To Donald John Trump it was a cheap opportunity to brag. “Forty Wall Street actually was the second-tallest building in downtown Manhattan,“ Trump said in a WWOR interview that day, ”and it was actually, before the World Trade Center, was the tallest — and then, when they built the World Trade Center, it became known as the second-tallest. And now it’s the tallest.”

The man who would some fifteen years and one month later steal the presidency was even then no stranger to the staggering insensitivity of bolstering his pompous conceit with statistical nonsense and exaggeration in the midst of tragedy. New York City, to those who know it, is loosely divided into uptown, midtown and downtown. The Financial District where his Forty Wall Street building resides is downtown, but few notice or care which is the tallest building within these arbitrary boundaries.
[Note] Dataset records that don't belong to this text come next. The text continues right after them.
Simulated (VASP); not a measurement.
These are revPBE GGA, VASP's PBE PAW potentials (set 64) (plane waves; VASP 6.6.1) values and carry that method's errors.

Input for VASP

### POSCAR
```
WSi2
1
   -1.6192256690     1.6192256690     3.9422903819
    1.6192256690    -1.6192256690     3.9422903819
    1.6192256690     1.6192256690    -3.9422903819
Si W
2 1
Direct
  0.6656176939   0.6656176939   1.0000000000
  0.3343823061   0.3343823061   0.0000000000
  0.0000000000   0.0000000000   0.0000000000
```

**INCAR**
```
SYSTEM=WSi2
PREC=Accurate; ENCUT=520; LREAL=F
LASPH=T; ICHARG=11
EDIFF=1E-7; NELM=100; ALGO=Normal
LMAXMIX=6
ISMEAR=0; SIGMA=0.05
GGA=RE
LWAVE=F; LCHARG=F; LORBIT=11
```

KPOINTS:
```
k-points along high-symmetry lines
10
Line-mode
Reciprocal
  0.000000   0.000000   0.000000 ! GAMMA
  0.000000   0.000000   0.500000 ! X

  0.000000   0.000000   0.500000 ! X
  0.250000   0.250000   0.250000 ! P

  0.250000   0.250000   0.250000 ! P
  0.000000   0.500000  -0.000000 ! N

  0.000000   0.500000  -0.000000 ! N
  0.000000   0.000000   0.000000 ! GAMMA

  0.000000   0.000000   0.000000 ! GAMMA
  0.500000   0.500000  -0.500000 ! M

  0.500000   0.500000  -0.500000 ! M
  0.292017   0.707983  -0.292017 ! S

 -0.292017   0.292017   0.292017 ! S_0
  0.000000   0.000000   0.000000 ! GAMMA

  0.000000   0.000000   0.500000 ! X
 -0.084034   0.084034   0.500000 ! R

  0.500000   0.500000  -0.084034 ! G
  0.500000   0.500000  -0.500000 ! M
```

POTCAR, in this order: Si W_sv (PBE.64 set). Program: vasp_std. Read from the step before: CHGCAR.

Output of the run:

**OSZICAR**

Nor did Trump notice that the Twin Towers were two buildings, not one, relegating Forty Wall Street to the third tallest, not second. The dust had yet to settle on the agony of their destruction when Donald Trump, in a display of heartless disdain for the memories of the three thousand who died there, demoted the buildings in the callous promotion of his insatiable ego.

In Donald Trump’s mind there exists no calamity of history that can match the width and breadth of his ravenous, bloated self-aggrandizement. One could almost believe he was jealous of that terrible day, seventeen years ago, for daring to try to be larger than he.